3 years ago today, my life changed.  i desire today to be a new day.  a day in which baggage begins to lessen and bondage no longer holds me captive.  a day in which i can look the man i love in the eyes and say 'i love you' to the very depth of my being.

 i praise God for the 3 years i've had and look forward to those He will continue to give us. 

eric cooley, i praise my Jesus for you.  thank you for supporting your family to the full and loving me even when i'm incredibly unloveable!  you are a precious precious gift! 

all my love...

Monday, January 10, 2011

You Capture; Top 10 of 2010

This year I took photo after photo after photo.  Choosing a top 10 was incredibly hard.  I am a photographer of people and have such a passion for the emotion that's captured.  Here's a small glimpse into 10 of my very favorite photos from 2010.  They are in no particular order.

Nash at 9 months sitting pool side in Coca, Ecuador.

Nash and daddy riding the ATV at Aunt Michelle's

Ellie and Patty -- a dear friend and her daughter from a photo session

Baby Aviah

There aren't enough words for this moment -- I LOVE these two and this shot captured them FULLY!

Aunt Sarah lovin' Nash

This is probably my #1 from the year -- I simply love the expression caught right after nap time!  My how he's grown in the past two months!

Nash experiencing bubbles for the first time

My gnome

This sweet boy is such a gift! 
2010 brought much growth to my photography skills.  I am currently the proud business license holder of SCPhotography.  I am averaging about 2 sessions each month.  In November, I began shooting manually only. This has been a big challenge as I'm still teaching myself all about lighting, aperature, f-stops, etc. etc.

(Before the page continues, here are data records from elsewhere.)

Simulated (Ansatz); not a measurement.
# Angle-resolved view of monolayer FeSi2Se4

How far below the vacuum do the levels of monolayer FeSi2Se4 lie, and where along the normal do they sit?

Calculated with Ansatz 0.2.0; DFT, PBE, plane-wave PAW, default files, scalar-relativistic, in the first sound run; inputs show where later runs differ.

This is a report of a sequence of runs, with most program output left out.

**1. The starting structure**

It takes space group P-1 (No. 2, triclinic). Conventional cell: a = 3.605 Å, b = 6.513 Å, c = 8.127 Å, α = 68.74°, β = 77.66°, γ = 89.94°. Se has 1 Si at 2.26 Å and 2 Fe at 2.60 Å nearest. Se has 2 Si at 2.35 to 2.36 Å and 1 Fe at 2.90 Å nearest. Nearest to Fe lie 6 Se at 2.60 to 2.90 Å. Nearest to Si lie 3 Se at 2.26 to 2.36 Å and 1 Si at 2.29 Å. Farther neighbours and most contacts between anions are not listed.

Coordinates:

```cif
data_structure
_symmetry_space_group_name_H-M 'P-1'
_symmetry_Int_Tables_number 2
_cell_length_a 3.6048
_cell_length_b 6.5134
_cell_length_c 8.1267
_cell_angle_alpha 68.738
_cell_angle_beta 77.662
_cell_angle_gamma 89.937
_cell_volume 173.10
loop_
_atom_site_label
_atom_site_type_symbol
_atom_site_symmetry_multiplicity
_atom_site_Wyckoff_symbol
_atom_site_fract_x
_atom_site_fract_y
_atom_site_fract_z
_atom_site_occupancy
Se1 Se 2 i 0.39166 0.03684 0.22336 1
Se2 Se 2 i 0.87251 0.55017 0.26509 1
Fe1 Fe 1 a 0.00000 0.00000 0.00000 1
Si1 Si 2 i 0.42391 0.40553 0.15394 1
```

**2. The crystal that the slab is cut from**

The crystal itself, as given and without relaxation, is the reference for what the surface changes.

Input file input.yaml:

I continue to draw such a passion from taking photos though -- so I will continue this path and keep learning as I go.  Be looking for doorways in the next YOU CAPTURE challenge.  I'm excited to seek some out this week!

here's to another year...

I can hardly believe that it's almost the middle of January 2011 already.  Time goes so quickly!  We had a wonderful ending to our year.  Spending time with family and friends brought many moments to remember and much joy to my heart.  I have continued learning and growing daily through parenting my incredible son, trying to be the wife I desire to be and growing as a daughter of the King.  So often I wish I had the words to express what a disaster I make of it sometimes and how incredible the growth in the midst is.  Eloquent speech is not mine, so there aren't too many words; simply a lot of feelings that cycle nonstop through my  mind.  Life is a journey and thank goodness for that!  I daily reflect on how incredibly blessed I am and stand in awe of how much more I'm given than I ever deserve. 


Nash is a bright eyed, often bushy tailed 14 month old and loves every aspect of his life (mostly).  He is daily growing like a weed and soaking all he can in from what's around him.  His newest love is to growl like a tiger and play chase with mama or daddy.  He was super blessed over Christmas by many and had a great time loving on his big brother Alac while he was in town visiting.  He started walking on Christmas Eve.  It was crazy to reflect where Nash was a year ago at Christmas time and to see him dive in fully for operation chaos with all of his cousins.  He has grown SO much this past year!  We are so grateful for his life and look forward to watching him continue to learn and develop!


This  year we got together with the Cooley clan for family Christmas.  Part of getting together means getting everyone in for a family picture.  There were many attempts and thankfully a few pictures that were worth keeping.  We were thankful to get everyone together for another holiday!  It's such a blessing when all can gather together and truly see all that they have to be thankful for!


The cousin shot was a bit more difficult than getting everyone.  We have some crack ups in the crowd, but thankfully we achieved what was desired...another memory!


The magical part of Christmas always has me feeling as though I live in a fairy land and that there is so much more beyond beautiful place settings and decor.  Christmas carries so many significant meanings in my heart.  I love that it becomes more meaningful for many through fanciful tables, ornaments and meals.  It allows my heart to truly embrace the FULL meaning of Christmas.  Christ loves us so completely that we get these moments of pure bliss...the moments that find you almost holding your breath because you can hardly believe it is your dining area that's been transformed for queens and kings.  Christmas is such a beautiful time!  I praise God that we get to be in remembrance of His birth during this season. 


Nash received the original 1972 Fisher Price Airport for his Christmas gift this year.  Eric and I love shopping flea markets and in November we came across this plane set in mint condition.  We just had to offer this to Nash this year!  He loves it and gets better at navigating his way with all of the pieces daily.  It was a sweet find because his Hallmark ornament this year was the FP airplane.  We couldn't have asked for a better find!


Along with his airport he also received many other gifts.  His dino tent was a huge hit.  He loves to climb inside with his blanket and books.  We somedays find ourselves living within the walls of his tent. 



Having Alac home for Christmas is always good.  We had a great visit and look forward to his next!  We continue to be so thankful for so much!  May your 2011 be filled with RICH blessing in abundance!